It is easy to argue that Nepali universities need to reframe, expand, or even paradigmatically shift the scope and purpose of higher education. They should acknowledge the dynamics of rapid technological transformations. Similarly, they should have knowledge about the market economy and other emerging realities of the hyperconnected world. This will eventually help them to be effective learning centres for 21st-century learners.
However, this is not the case in higher education in Nepal as it is governed by a traditional mindset, tools and technology. The system, hence, is gradually becoming irrelevant in today’s fast-paced modern world. Now, it is necessary to examine the basic assumptions, points of reference, mindsets, influences of cultural dimensions, and existing educational paradigms prevalent in the higher education system to find the root causes of this relevancy problem.

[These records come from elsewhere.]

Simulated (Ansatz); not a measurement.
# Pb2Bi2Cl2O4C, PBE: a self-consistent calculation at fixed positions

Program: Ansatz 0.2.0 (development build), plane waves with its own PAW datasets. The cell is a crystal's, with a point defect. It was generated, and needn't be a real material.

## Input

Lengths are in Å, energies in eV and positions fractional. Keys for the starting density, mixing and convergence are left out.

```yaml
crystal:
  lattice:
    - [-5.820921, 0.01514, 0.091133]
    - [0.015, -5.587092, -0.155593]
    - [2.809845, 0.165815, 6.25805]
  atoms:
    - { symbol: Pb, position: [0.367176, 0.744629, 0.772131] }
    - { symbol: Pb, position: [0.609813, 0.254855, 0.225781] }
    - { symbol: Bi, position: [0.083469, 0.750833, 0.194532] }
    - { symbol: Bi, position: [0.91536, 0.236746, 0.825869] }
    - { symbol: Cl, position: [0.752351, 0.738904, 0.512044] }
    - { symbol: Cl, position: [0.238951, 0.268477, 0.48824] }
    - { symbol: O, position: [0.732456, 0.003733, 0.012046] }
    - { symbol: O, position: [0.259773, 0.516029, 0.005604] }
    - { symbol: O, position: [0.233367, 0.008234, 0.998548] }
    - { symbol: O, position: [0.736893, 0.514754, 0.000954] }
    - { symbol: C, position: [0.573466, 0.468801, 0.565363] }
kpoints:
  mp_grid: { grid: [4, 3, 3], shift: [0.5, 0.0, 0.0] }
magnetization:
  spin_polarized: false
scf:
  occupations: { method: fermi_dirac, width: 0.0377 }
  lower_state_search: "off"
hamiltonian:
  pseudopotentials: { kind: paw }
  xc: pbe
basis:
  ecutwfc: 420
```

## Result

The ends vs means of higher education
Universities in Nepal operate under the pretext that graduate or postgraduate education has its own distinctive ends. In other words, universities in Nepal begin the process of developing their courses, syllabuses, pedagogies, research methodologies and standards for evaluation. Then, they assume that education is an end in itself rather than a means to an end.
Without rethinking this basic assumption, improving educational practices will not solve the academic challenges universities are facing in relation to student decline and drop-out or students preferring foreign universities for their higher education.
Nepali students tend to seek higher education in the United States, the United Kingdom, Australia, and Canada because Nepali universities are unable to provide relevant courses and degrees sufficient to meet the needs and desires of 21st-century scholars. Therefore, Nepali universities need to introduce new courses, specialisations and interdisciplinary courses with robust planning and authentic pedagogies to attract students and retain them.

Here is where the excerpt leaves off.